Q: How does Spring Data JPA work? Repositories, queries, N+1, fetch types.

Answer:

Spring Data JPA = repository abstraction over JPA (Hibernate by default). Define an interface, get a working DAO at runtime via dynamic proxy.

Repository Hierarchy

Repository<T, ID>            (marker)
 └─ CrudRepository           (save, findById, delete, count)
    └─ PagingAndSortingRepository
       └─ JpaRepository      (flush, batch, findAll w/ Sort, getReferenceById)

Define

public interface OrderRepository extends JpaRepository<Order, Long> {
    List<Order> findByCustomerId(Long customerId);
    Optional<Order> findByIdAndStatus(Long id, OrderStatus status);
    long countByStatus(OrderStatus status);
    boolean existsByEmail(String email);
}

No implementation. Spring generates one.

Query Derivation (From Method Names)

findBy / readBy / queryBy / countBy / existsBy ...
findByXAndY findByXOrY findByXBetween findByXIn findByXLike findByXNotNull
findByXOrderByYDesc findFirst10ByXOrderByCreatedAtDesc

@Query (JPQL/HQL)

@Query("select o from Order o where o.customer.email = :email and o.status = :status")
List<Order> activeFor(@Param("email") String email, @Param("status") OrderStatus status);

@Query(value = "select * from orders where total > ?1", nativeQuery = true)
List<Order> highValue(BigDecimal threshold);

Modifying

@Modifying
@Transactional
@Query("update Order o set o.status = :s where o.id = :id")
int updateStatus(@Param("id") Long id, @Param("s") OrderStatus s);

@Modifying required for UPDATE/DELETE/INSERT JPQL.

Pagination & Sort

Page<Order> page = repo.findByStatus(OrderStatus.PAID,
    PageRequest.of(0, 20, Sort.by("createdAt").descending()));

page.getContent();    // current page
page.getTotalPages(); // → triggers a count query

Use Slice<T> instead of Page<T> to skip the count query — cheaper for infinite scroll.

N+1 Problem (The Big One)

@Entity
class Order {
    @ManyToOne(fetch = FetchType.LAZY) Customer customer;
}

orders.forEach(o -> System.out.println(o.getCustomer().getName()));
// 1 query for orders + N queries (one per order's customer) → N+1

Fixes:

1. JOIN FETCH

@Query("select o from Order o join fetch o.customer where o.status = :s")
List<Order> findWithCustomer(@Param("s") OrderStatus s);

2. @EntityGraph

@EntityGraph(attributePaths = {"customer", "items"})
List<Order> findByStatus(OrderStatus s);

3. Batch fetching (Hibernate)

@BatchSize(size = 50)
@OneToMany ... List<Item> items;

4. DTO projection — best when you only need a subset

public interface OrderSummary {
    Long getId();
    String getCustomerName();
    BigDecimal getTotal();
}

@Query("select o.id as id, o.customer.name as customerName, o.total as total from Order o")
List<OrderSummary> summaries();

FetchType Default Recap

RelationDefault
@OneToOneEAGER
@ManyToOneEAGER
@OneToManyLAZY
@ManyToManyLAZY

[!IMPORTANT] Make all @*ToOne LAZY (fetch = FetchType.LAZY). Eager loads cascade — one entity ends up loading half the schema.
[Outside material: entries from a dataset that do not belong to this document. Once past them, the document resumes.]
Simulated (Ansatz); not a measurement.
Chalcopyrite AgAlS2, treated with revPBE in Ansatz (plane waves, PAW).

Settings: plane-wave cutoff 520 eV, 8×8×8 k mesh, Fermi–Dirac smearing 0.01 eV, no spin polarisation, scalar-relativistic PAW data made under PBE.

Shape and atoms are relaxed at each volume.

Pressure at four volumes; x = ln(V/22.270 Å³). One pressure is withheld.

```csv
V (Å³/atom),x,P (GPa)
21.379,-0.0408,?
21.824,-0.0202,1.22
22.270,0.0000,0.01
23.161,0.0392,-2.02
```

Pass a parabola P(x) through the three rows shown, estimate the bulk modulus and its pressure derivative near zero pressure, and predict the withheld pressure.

Lazy Init Outside Transaction

Order o = repo.findById(1L).get();   // tx ends here
o.getItems().size();                 // 💥 LazyInitializationException

Fix: keep transaction open (@Transactional), use JOIN FETCH, or @EntityGraph.

getReferenceById vs findById

Order o = repo.findById(1L).orElseThrow();     // SELECT now
Order ref = repo.getReferenceById(1L);          // proxy, no SELECT until access

Useful when assigning @ManyToOne relations without loading the parent:

order.setCustomer(customerRepo.getReferenceById(customerId));

Custom Repository (Beyond Generated Methods)

public interface OrderRepositoryCustom {
    List<Order> search(OrderSearchCriteria c);
}

public class OrderRepositoryImpl implements OrderRepositoryCustom {
    @PersistenceContext EntityManager em;

    public List<Order> search(OrderSearchCriteria c) { /* CriteriaBuilder */ }
}

public interface OrderRepository extends JpaRepository<Order, Long>, OrderRepositoryCustom { }

Specifications (Dynamic Queries)

public interface OrderRepository extends JpaRepository<Order, Long>, JpaSpecificationExecutor<Order> {}

Specification<Order> spec = Specification
    .where(OrderSpecs.statusEq(PAID))
    .and(OrderSpecs.totalGt(100));

repo.findAll(spec, PageRequest.of(0, 20));

Auditing

@EnableJpaAuditing
public class JpaConfig { }

@Entity
@EntityListeners(AuditingEntityListener.class)
class Order {
    @CreatedDate Instant createdAt;
    @LastModifiedDate Instant updatedAt;
    @CreatedBy String createdBy;
}

Common Pitfalls

  • Open Session In View (spring.jpa.open-in-view) — defaults to true. Hides N+1 by keeping session alive across the view layer. Disable it in production APIs.
  • Bidirectional toString() → infinite loop. Exclude collections.
  • save() returns the managed entity — assign back: order = repo.save(order);.
  • @Transactional on private/self-call — proxy bypassed, no transaction. See @Transactional deep-dive.
  • Cascade ALL on @ManyToMany — deleting one side wipes the other. Avoid.